Open jwatt opened 5 years ago

jwatt commented 5 years ago

I'm trying to back up a Win10 user's HOME directory. In cmd.exe I run:

C:\Users\me>duplicacy.exe -d init mine "sftp://me@backup-2/backups/me"
Reading the environment variable DUPLICACY_SSH_KEY_FILE
Attempting public key authentication
Reading the environment variable DUPLICACY_SSH_KEY_FILE
Failed to load the SFTP storage at sftp://me@backup-2/backups/me: Can't access the storage path backups/me: file does not exist

C:\Users\me>ssh me@backup-2 "ls -l backups"
total 0
drwxr-xr-x 1 me users 0 Jan 18 13:16 me

As can be seen from the ssh command, that directory does in fact exist.

gboudreau commented 5 years ago

Did you try "sftp://me@backup-2//path/to/backups/me/", i.e. the absolute path of the me folder ? And with a trailing / ? I use both myself, but I seem to remember at least the trailing / is required; not sure about the absolute path.

jwatt commented 5 years ago

Thanks for the suggestion. Yes, I tried that (including the double forward slash between the domain and the path to denote it as absolute) both with and without a trailing slash. I just ran those tests again to confirm, and indeed, I still get the same error message.

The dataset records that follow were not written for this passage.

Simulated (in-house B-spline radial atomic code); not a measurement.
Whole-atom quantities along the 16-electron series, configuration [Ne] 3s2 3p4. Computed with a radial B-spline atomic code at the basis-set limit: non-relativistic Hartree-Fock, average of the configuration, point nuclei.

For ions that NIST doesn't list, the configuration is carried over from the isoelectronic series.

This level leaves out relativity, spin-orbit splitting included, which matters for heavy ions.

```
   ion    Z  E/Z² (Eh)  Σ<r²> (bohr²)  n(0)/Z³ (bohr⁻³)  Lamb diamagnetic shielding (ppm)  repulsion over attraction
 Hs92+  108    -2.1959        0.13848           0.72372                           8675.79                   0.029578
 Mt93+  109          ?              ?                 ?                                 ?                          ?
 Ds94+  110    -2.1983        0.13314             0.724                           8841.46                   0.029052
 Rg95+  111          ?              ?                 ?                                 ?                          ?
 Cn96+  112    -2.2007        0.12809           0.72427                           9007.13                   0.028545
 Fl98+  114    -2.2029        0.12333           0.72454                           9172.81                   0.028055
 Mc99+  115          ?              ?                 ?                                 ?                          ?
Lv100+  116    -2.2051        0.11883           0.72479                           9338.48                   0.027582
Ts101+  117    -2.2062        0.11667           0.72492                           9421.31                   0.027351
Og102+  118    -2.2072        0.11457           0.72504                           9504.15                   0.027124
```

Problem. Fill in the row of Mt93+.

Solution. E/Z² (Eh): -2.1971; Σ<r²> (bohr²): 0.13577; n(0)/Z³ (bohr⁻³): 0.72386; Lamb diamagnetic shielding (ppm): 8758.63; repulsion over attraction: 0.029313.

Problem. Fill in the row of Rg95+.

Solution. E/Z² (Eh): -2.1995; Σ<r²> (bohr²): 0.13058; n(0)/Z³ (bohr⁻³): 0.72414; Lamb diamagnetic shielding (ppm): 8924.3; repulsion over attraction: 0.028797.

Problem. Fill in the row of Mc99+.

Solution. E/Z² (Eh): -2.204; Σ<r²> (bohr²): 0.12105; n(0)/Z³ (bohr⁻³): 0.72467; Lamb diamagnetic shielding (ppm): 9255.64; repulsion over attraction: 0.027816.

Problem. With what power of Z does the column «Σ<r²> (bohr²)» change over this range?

gilbertchen commented 5 years ago

@jwatt can you verify that the path is accessible using sftp instead of ssh, like:

sftp me@backup-2
cd backups/me
jwatt commented 5 years ago

@gilbertchen Ah! No, that does not work. It seems that the NAS box that I'm using presents a very different filesystem layout when connected via SFTP vs when connected via SSH. Ugh!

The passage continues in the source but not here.